Book Review: The deadly legacy of the Cold War in the modern world

The anti-communist purge in Indonesia in the 1960s is retold in a compelling examination of US Cold War policy.

Book review: Vincent Bevins, The Jakarta Method: Washington’s anti-communist crusade and the mass murder program that shaped our world (Hachette, 2020)

The world is awash with reports of alleged Chinese interference and influence operations in diverse countries and international organisations.  This is usually seen as evidence of China’s efforts to shape the world to suit its interests and undermine the US-led postwar rules-based world order.

Despite the expressed outrage in the West, China’s alleged behaviour should not be surprising. Great powers have always tried to dominate the world they live in. Indeed, Vincent Bevins’s new bookThe Jakarta Method shines an important light on US efforts to forge a capitalist world order during the Cold War. 

Bevins is able to enrich our knowledge of this overlooked chapter in Cold War history thanks to reporting on recently declassified CIA documents, as well as interviews with survivors. The most important case that he deals with took place in Indonesia, culminating with a coup against President Sukarno in 1965.

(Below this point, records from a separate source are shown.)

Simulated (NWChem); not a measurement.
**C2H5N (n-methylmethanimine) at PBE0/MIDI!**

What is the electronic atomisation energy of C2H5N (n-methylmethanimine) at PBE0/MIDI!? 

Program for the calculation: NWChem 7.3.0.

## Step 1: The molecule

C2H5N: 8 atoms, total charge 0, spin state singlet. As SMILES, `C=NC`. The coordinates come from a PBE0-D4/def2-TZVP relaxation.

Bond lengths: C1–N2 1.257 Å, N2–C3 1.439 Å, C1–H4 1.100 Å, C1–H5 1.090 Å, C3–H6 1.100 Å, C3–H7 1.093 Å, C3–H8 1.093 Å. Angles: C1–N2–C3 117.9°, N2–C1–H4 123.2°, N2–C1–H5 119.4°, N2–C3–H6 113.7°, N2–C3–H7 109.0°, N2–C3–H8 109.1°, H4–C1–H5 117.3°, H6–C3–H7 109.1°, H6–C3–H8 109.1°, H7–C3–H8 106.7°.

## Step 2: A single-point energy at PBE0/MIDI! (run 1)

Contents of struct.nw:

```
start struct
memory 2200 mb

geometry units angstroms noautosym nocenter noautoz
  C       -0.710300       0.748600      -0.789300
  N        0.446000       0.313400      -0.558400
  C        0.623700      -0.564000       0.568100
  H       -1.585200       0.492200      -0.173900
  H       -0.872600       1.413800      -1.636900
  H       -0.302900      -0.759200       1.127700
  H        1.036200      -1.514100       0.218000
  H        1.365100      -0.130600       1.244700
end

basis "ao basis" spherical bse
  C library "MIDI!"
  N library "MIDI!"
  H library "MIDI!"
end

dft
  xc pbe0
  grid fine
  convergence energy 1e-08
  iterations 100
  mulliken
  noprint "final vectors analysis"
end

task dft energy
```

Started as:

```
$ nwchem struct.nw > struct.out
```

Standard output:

Sukarno was a founding father of the newly independent Indonesia following the Second World War. He was a visionary who brought together different religions, ethnicities and political strains on the almost 18000 islands to create today’s Indonesia.

Bevins writes in the early years of the Cold War the US felt that it could deal with Sukarno, even though he was left-leaning and a strident anti-colonialist. But America became concerned in the 1950s when the Indonesia Communist Party started performing better and better in elections.

And then Sukarno emerged as a leader of the Third World when he organised an important meeting of the countries of Asia and Africa, the 1955 Bandung Conference. The mission was to stand up against former colonial masters and challenge the rules of the world order.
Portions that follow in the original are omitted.